5.3. Distance–Density Correlation

In this section, correlation analysis is conducted between distance and density. Through curve fitting, it is found that at small scales, the D-S functions and D-S^a functions of [Candidate→cp] exhibit good power-law relationships (Figure 9 and Figure 10). Taking [SC→cp] as an example, a power-law distribution was fitted with parameters a = 3905.2888 and b = −1.298, resulting in an R² value of 0.9966. This indicates a power-law decay of density as distance increases, which can be expressed as:

$$S\left(x\right)~x^{-\beta }$$

(17)

$$S^a\left(x\right)~x^{-{\beta }_a}$$

(18)

The power-law decay relationship between density and distance provides a mathematical method for accurately describing the agglomeration effect by agglomeration kernel elements to catering points as well as a more precise basis for the mechanism of preferential attachment in the competition for catering point site selection.

5.4. Effective Distance of Agglomeration Effect

Looking back, let us analyze the derivative of the distance–area function, which represents the relationship between the corresponding growth rate in buffering area and x with a small distance increment $\Delta x$. It is defined as:

$${Area}_A^{\prime }\left(x\right)=\underset{\Delta x\to 0}{\lim }\frac{Are{a}_A\left(x+\Delta x\right)-Are{a}_A\left(x\right)}{\Delta x}$$

(19)

Figure 11 illustrates the ${Area}^{\prime }\left(x\right)$ function curves of [Candidate].
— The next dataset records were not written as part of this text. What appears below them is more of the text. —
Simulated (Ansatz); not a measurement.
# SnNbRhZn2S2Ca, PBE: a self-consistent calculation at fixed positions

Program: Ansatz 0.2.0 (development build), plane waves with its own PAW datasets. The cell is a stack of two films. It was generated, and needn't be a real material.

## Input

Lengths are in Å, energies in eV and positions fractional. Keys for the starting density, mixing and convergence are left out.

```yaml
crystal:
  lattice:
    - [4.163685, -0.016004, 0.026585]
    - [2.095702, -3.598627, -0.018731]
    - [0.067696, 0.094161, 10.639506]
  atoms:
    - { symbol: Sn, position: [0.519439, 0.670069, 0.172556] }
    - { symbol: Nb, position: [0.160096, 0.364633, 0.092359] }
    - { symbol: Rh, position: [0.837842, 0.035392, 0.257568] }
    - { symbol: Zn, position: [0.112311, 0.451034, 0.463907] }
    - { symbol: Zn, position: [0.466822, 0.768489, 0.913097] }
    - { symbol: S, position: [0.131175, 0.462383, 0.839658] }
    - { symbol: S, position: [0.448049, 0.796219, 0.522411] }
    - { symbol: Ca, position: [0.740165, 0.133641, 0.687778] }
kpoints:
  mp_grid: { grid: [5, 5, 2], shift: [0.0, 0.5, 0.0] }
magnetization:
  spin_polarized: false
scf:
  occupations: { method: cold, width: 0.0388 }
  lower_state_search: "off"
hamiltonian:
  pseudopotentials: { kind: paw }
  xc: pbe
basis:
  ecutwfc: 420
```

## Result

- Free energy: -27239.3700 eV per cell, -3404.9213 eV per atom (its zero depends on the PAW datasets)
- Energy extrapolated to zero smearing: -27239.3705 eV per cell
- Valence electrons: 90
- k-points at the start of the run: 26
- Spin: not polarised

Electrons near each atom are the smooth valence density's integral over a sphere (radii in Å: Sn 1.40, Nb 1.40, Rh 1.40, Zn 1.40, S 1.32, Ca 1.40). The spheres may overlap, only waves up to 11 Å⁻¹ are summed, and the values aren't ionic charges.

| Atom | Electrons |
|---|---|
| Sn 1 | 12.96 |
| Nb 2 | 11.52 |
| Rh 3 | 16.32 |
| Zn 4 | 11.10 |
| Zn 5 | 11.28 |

Figure 11 illustrates the presence of an extremum point on each curve. The x-axis value corresponding to the extremum point is referred to as the “inflection point distance”, which represents a change in the area growth rate. The inflection point distance is dependent on the size and spatial location of the [Candidate]. In Figure 11, when x is small, each $R_{A_i}\left(x\right)$ in A does not intersect the others. At this point, the relationship between ${Area}_A^{\prime }\left(x\right)$ and x is roughly proportional (as evidenced by the linear relationship of each curve before the inflection point in Figure 11, which is analogous to the derivative of the area of a circle that is proportional to the radius). As x increases, each $R_{A_i}\left(x\right)$ begins to intersect the others, the intersecting area becomes larger, and the contribution of more $R_{A_i}\left(x\right)$ to ${Area}_A^{\prime }\left(x\right)$ decreases until it disappears. Therefore, ${Area}_A^{\prime }\left(x\right)$ has an inflection point, and the value decreases after the inflection point.

This paper suggests that using the “inflection point distance” to represent the effective agglomeration distance of A is appropriate. Notably, the “inflection point distance” does not indicate the agglomeration distance of an individual in A but rather serves as a representation of the effective agglomeration distance of A as a whole. This is because after the inflection point, the density of ${Area}_A^{\prime }\left(x\right)$ no longer represent the total agglomeration effect by A. The excellent correspondence between the inflection point distance and the cutoff distance (as shown in Table 5) provides strong support for the use of the inflection point distance to represent the effective agglomeration distance of A.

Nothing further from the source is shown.